TensorFlow word2vec tutorial input

While going through the TensorFlow word2vec tutorial, I had a hard time following the tutorial's explanation regarding the placeholders that store the inputs to the skip-gram model. The explanation states that

The skip-gram model takes two inputs. One is a batch full of integers representing the source context words, the other is for the target words... Now what we need to do is look up the vector for each of the source words in the batch... Now that we have the embeddings for each word, we'd like to try to predict the target word.

However, since we are using the skip-gram model (as opposed to CBOW), shouldn't we instead have to look up the word vector for each of the target words, and then predict the context words given the target words?

In addition, I'm assuming that the code below first declares a placeholder for the target words (inputs), and then one for the source context words (our labels).

train_inputs = tf.placeholder(tf.int32, shape=[batch_size])
train_labels = tf.placeholder(tf.int32, shape=[batch_size, 1])

Am I misunderstanding the tutorial?

Solution

The skip-gram tutorial assumes your dataset made like this one:

(quick, the), (quick, brown), (brown, quick), (brown, fox), ...

where it is intended as pair (input, output) = (center_word, context_word).

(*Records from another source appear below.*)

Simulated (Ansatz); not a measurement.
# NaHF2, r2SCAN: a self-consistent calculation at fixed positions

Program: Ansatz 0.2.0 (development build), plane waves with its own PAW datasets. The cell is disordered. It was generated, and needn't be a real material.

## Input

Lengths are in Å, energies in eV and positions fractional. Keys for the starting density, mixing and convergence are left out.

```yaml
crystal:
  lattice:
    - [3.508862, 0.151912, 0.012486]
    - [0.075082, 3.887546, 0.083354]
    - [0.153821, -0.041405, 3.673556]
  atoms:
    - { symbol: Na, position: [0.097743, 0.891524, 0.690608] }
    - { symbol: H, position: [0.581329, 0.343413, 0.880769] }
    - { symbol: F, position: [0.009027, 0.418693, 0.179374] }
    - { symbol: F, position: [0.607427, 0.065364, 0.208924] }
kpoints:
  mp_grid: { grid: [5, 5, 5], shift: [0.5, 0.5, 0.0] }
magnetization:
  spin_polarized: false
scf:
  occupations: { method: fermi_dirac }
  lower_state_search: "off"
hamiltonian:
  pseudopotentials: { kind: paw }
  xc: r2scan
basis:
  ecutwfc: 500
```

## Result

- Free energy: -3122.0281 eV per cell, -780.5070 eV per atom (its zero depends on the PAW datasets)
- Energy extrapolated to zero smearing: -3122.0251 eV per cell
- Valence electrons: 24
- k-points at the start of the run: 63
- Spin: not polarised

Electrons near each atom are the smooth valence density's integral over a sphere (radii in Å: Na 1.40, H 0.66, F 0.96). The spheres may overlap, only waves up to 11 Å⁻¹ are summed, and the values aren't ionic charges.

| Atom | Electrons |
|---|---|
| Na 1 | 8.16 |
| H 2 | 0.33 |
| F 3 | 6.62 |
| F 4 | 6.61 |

As a matter of fact, if you average over multiple (input, output) pairs, you will obtain a behavior similar to the one of predicting each of the context words at each example.

This choice is also justified by the use of NCE as loss function, and NCE tries to distinguish a single target word (one of the words of the context) among some noise words (randomly selected).

Your inputs and outputs placeholder should have the same dimension (batch_size,1) but the input are simply (batch_size) because the embedding layer automatically expands the dimension while the loss function (where you provide labels) needs a matrix as input.

So, the tutorial is not a precise implementation of the skip-gram model of Mikolov, but makes some approximations for the sake of code simplicity and readability.